Linear equations are mathematical expressions that form a straight line when plotted on a graph. They are called "linear" because their graph is a straight line. These equations typically have two variables, often represented as "x" and "y". These variables represent points on the x and y axes of a coordinate plane, respectively. A standard form for a linear equation is given by \(ax + by = c\), where "a", "b", and "c" are constants.
Linear equations can be written in several forms:

• Standard Form: \(ax + by = c\)
• Slope-Intercept Form: \(y = mx + b\)
• Point-Slope Form: \(y - y_1 = m(x - x_1)\)

In these equations, the coefficient "m" represents the slope, which shows how steep the line is. The constant "b" (in slope-intercept form) is the y-intercept, the point where the line crosses the y-axis. Linear equations are fundamental because they model real-world situations where relationships between two variables are proportional and predictable.

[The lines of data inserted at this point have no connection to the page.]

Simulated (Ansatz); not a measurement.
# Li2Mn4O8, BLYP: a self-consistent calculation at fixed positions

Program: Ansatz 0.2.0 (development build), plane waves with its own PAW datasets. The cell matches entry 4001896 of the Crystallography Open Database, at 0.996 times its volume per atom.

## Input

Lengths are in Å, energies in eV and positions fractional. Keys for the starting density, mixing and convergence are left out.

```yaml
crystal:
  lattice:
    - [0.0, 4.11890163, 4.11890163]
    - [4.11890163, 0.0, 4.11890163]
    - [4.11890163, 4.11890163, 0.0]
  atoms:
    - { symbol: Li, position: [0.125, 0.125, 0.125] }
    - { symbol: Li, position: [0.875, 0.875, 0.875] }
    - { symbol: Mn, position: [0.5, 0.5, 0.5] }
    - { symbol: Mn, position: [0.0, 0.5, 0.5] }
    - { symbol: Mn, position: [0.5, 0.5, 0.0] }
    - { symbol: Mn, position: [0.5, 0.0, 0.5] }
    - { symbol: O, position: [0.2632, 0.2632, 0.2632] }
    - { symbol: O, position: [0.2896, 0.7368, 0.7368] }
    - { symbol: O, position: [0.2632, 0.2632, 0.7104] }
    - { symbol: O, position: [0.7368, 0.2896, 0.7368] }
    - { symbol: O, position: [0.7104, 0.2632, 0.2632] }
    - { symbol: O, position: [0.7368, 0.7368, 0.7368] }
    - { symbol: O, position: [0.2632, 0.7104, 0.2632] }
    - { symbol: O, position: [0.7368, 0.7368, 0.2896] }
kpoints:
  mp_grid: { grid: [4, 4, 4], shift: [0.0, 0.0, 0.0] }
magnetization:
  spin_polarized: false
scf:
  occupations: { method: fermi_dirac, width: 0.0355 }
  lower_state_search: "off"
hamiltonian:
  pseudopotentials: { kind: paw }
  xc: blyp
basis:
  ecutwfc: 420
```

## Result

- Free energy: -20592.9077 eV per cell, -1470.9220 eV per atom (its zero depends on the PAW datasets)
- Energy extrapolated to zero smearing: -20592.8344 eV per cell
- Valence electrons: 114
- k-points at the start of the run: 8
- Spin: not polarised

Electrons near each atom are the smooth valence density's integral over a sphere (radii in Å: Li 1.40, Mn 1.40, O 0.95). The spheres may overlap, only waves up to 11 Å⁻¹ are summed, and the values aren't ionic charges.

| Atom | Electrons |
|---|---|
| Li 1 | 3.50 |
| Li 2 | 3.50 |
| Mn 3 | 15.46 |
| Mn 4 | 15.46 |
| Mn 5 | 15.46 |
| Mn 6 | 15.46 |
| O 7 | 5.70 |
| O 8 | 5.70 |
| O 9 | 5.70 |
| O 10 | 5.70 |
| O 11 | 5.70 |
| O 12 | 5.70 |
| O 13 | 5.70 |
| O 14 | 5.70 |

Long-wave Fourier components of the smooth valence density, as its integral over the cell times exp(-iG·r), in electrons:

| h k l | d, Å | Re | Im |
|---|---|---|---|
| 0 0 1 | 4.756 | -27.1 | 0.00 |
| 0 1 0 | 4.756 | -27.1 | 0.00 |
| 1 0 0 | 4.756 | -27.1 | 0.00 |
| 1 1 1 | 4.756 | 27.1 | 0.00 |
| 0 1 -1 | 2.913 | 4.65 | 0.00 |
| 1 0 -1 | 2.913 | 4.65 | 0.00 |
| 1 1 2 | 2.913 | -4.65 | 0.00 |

The coordinate plane is a two-dimensional surface formed by two perpendicular number lines intersecting at a point called the origin. These number lines are referred to as the x-axis (horizontal) and the y-axis (vertical). The resulting grid allows you to graph equations and easily see relationships between numbers.
Each point on the coordinate plane is represented by an ordered pair \((x, y)\), where "x" is the distance from the y-axis and "y" is the distance from the x-axis. This ordered pair is crucial for graphing linear equations and finding intercepts. For example, the x-intercept occurs when \(y=0\), and the y-intercept happens when \(x=0\).
The coordinate plane is divided into four quadrants:

• Quadrant I: both x and y are positive
• Quadrant II: x is negative and y is positive
• Quadrant III: both x and y are negative
• Quadrant IV: x is positive and y is negative

Understanding the coordinate plane allows you to graph linear equations accurately and recognize patterns or trends present in the data.

Solving equations means finding the value(s) of the variable(s) that make the equation true. When solving, we perform operations to isolate the variables step by step.
In the context of finding the x-intercept of a linear equation, we follow a systematic method:

• Step 1: Set \(y\) to zero. This step helps find where the equation touches the x-axis.
• Step 2: Simplify the equation. With \(y\) set to zero, simplify terms to isolate the variable "x".
• Step 3: Use basic algebraic operations. You may need to add, subtract, multiply, or divide to solve for "x".

For our example, solving \(y = 2x + 20\) with \(y = 0\) involves subtracting 20 to get \(-20 = 2x\), then dividing by 2 to isolate \(x\). This results in \(x = -10\), so the x-intercept is \(-10\).
Solving equations effectively requires a solid understanding of algebraic principles and is essential for tackling more complex mathematical problems.